Speaking
I’m also a performer and I love the thrill of a live audience.
I spent many years as a ghost tour guide in York, and then became a professional live interpreter, working in costume and usually in character at sites as varied as Hampton Court Palace, the Tower of London, No.1 Royal Crescent, Bath and Audley End House. For over five years I led the interpretive team in the service wing at Audley, playing the slightly mischievous first kitchenmaid. It all helped to hone my skills as a public speaker, and, while I still occasionally don a corset and a silly hat, I’m more often to be found being myself.
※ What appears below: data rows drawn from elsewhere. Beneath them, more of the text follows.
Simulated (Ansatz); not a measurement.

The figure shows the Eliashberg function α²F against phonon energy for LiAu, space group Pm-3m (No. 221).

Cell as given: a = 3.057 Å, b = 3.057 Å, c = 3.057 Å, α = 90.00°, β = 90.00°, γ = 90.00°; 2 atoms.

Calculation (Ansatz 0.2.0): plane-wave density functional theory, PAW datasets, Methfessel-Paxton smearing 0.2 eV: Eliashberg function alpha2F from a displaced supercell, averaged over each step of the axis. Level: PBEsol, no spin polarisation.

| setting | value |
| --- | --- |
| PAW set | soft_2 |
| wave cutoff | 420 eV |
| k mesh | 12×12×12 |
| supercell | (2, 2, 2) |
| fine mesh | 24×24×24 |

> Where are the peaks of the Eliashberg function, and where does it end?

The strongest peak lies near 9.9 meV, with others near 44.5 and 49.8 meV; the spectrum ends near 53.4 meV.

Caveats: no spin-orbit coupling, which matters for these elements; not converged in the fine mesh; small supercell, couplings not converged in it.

Past and present clients include: The Arts Society (formerly NADFAS), Historic Royal Palaces, The National Trust, Jane Street, Marstons, The Bowes Museum, Salon London, Fairfax House, Ealing Museums, The WI, Halifax Festival, and Morley Arts Festival. I also appear as part of the general public programme for venues such as Leyburn Garden Rooms, The Spring, Havant, and Otley Courthouse.
In addition to my listed talks, I can also work with caterers to plan historically inspired or themed menus, then acting as compere and speaker for the evening, introducing courses and giving context.
Please contact georgia@kbjmanagement.co.uk for all speaking enquiries
Current Lectures
- Serving Winston: the story of Churchill’s longest-serving cook.
Drawing on research for my recent book, this talk looks at Georgina Landemare’s life and times. More than just a story of a cook and her illustrious employer, this is also about food in the 20th century and domestic service.
- Eating with Queen Victoria: a Greedy Queen.
Based on my first book, a heady romp through Victoria’s kitchens and dining rooms which gives an entirely new perspective on Britain’s best-known monarch.
Food
- Dining at Downton: cooking and eating in the early 20th century country house
Going beyond the Official Downton Abbey Cookbook, this talk looks at the real stories of below and above stairs life in the houses which inspired the TV series.
- To please the palate, charm the eye: 400 years of food as ephemeral art.
Concentrating on food presentation, this lecture explores food and fashion over the last 400 years, from Tudor pies,to arctic roll.
- Spaddles & Sorbets: A history of ice cream.
Does what it says on the tin. Usually includes recipes to take away and cook at home.
- Appearing to Advantage: The art of dining in Georgian England.
Covers dinner in what one commentator called the epitome of civilisation.
- Trial by dinner: The art of dining in Victorian England.
Exactly as it says, this talk covers the changing layout of the table, and etiquette of dining, in the nineteenth century.
- A Cake History.
English history, seen through a veil of sweet cake crumbs.
- By George! Dining with royalty in Georgian England
Modern Britain was born under the four Georges, including modern food. This talk considers the highs and definite lows of royal dining in a time of enlightenment and excess.
Drink
- Cuckold’s Delight & Mother’s Ruin: a history of gin in England.
(I also have a more general talk on alcohol in C17th England)
Lots of lurid pictures of drunk people as I explain the darker side of gin. Popular to have as part of a gin tasting evening...
- Wives and witches: the art of taking tea in the eighteenth and nineteenth centuries.
Looking at tea, from its elite origins to its role as the national drink of England, from a gently gendered perspective.
- A witch’s tipple: a history of coffee in England
Occasionally rather rude glimpse into coffee in the past.
- In Due Praise of Chocolate: Drinking, eating and cooking the divine bean in Georgian England.
From 17th century liquid gold, to 20th century snacking, looks at chocolate in all its glory
Christmas
- Christmas is a lusty fellow: the Georgian Christmas.
Christmas yes, but sharply in decline – lecture looks at what we did before the Victorians reinvented the jolliest of seasons.
- Christmas Dinner: from Edward I to Edward VII.
A swift trot through the vagaries of dinner from the medieval to almost modern times.
- Steamed puddings and shopping ahoy! The Victorians and the invention of Christmas
Concentrating on the Victorian Christmas, this combines elements of the Beeton lecture with a jolly Christmassy bent. Contains turkey and nuts.